The trust submitted a revised request to the DHSC for £12m, which has been approved since the board meeting. In a statement, the trust said this would fund the “most pressing priorities”.
Saffron Cordery, policy and strategy director at NHS Providers, said these problems have been common across the sector. She said: “We are absolutely seeing some issues with trusts struggling to access capital funding for emergency maintenance work.
“There’s a growing backlog that has become more and more pressing and trusts need instant investment.
“NHS Improvement and the DHSC are trying to keep within the spending limit and that’s where the cumulative impact of the capital to revenue transfers comes home to roost. There is a consequence to this and trusts absolutely need the money to address these pressing risks.”
The DHSC did not respond to HSJ’s request for comment.
Data published by NHS Digital shows the backlog of “high risk” maintenance issues at trusts has been rising in recent years, growing to £950m in 2016-17.
After the third quarter of 2017-18, trusts had reduced their spending forecasts to £3.4bn, from the original plan of £4.3bn. This is still £100m above the limit for the sector, even after taking account of additional cash announced in the Budget.

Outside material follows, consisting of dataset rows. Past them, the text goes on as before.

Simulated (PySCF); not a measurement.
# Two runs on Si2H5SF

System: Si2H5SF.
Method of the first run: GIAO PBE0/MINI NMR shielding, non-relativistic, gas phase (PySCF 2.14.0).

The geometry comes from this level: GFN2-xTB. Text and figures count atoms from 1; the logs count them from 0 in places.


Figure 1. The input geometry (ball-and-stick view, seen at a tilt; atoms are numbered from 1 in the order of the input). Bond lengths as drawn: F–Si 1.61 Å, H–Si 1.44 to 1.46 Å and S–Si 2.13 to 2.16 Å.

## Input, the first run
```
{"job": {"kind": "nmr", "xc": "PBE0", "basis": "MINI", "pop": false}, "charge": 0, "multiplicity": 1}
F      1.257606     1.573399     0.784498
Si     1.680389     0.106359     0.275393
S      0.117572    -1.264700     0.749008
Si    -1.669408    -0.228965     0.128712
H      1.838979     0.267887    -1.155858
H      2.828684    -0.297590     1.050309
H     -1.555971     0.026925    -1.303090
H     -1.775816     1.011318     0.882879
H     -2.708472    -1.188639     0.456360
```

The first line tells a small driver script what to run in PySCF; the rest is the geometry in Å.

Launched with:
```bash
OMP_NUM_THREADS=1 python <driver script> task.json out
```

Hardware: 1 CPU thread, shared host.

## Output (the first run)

A Barts spokeswoman said: “The trust has been facing capital constraints for some time. We have undertaken a detailed prioritisation exercise and have managed to secure DHSC funding for the most pressing priorities that cannot wait until the next financial year.”
She said this would include the installation of two new MRI scanners and updating IT equipment. The trust also receives funds from its charity but this is allocated through a separate capital programme.
Foundation trusts in surplus have greater control over their capital spending as they can draw on cash reserves built up in previous years.